Context
PayLink, a B2B payments platform, ingests transaction, ledger, and webhook events from PostgreSQL, partner APIs, and regional payment gateways. The current pipeline is a mix of hourly batch ETL and ad hoc consumers, which causes duplicate financial records and inconsistent downstream balances during network partitions.
You are asked to redesign the pipeline and explain how CAP theorem trade-offs apply to your design. The platform must continue processing payment events during partial outages, while preserving correctness for finance reporting and reconciliation.
Scale Requirements
- Throughput: 120K events/sec peak, 25K avg
- Event size: 1-4 KB JSON/Avro
- Daily volume: ~2.5B events/day, ~6 TB raw
- Latency: fraud and ops dashboards < 10 seconds; finance warehouse < 5 minutes
- Retention: raw immutable events for 180 days; curated financial tables for 7 years
Requirements
- Design an ingestion and processing architecture for payment events, CDC updates, and third-party webhooks.
- Explain where the system chooses consistency over availability and where it chooses availability over consistency under partition scenarios.
- Support idempotent processing, replay, and backfills without double-counting transactions.
- Produce two outputs:
- low-latency operational views for fraud/risk
- strongly governed finance tables for reconciliation and reporting
- Define data quality checks for schema drift, duplicate events, missing ledger entries, and out-of-order delivery.

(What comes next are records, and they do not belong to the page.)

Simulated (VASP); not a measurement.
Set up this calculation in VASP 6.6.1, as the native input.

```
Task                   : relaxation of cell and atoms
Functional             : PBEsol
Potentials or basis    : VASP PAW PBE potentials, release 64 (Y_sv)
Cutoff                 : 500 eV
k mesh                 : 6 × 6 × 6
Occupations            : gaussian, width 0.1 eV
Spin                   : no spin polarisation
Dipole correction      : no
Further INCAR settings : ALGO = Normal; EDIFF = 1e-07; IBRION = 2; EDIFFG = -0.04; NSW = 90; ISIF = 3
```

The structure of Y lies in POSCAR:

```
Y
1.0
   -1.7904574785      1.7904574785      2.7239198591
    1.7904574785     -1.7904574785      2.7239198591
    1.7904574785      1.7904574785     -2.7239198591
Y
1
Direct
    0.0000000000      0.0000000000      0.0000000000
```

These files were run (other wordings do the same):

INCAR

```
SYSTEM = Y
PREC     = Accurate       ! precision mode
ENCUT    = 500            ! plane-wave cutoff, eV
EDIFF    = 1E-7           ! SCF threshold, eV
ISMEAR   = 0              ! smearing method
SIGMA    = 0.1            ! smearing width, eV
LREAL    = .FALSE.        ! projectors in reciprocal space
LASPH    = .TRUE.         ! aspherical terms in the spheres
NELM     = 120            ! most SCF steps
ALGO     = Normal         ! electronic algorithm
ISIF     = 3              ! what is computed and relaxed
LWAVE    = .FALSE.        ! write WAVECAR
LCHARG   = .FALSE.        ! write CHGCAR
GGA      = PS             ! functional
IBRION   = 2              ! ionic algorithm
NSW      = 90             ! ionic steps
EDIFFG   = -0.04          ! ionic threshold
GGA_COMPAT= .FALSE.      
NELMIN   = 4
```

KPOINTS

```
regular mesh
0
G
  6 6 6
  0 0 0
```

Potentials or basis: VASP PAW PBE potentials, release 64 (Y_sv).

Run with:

- Describe orchestration, monitoring, and incident response for lag, failed loads, and partition-related inconsistencies.
Constraints
- AWS-first environment; existing stack includes Kafka, Airflow, S3, and Snowflake
- PCI scope applies to payment attributes; PII must be tokenized before landing in analytics stores
- Incremental budget cap: $35K/month
- Team of 5 data engineers; solution should avoid excessive operational complexity
- Regional gateway outages and cross-AZ network partitions are expected failure modes
Your answer should explicitly connect design choices to CAP theorem: for example, whether fraud dashboards can tolerate eventual consistency, while ledger reconciliation requires linearizable or transactionally consistent writes.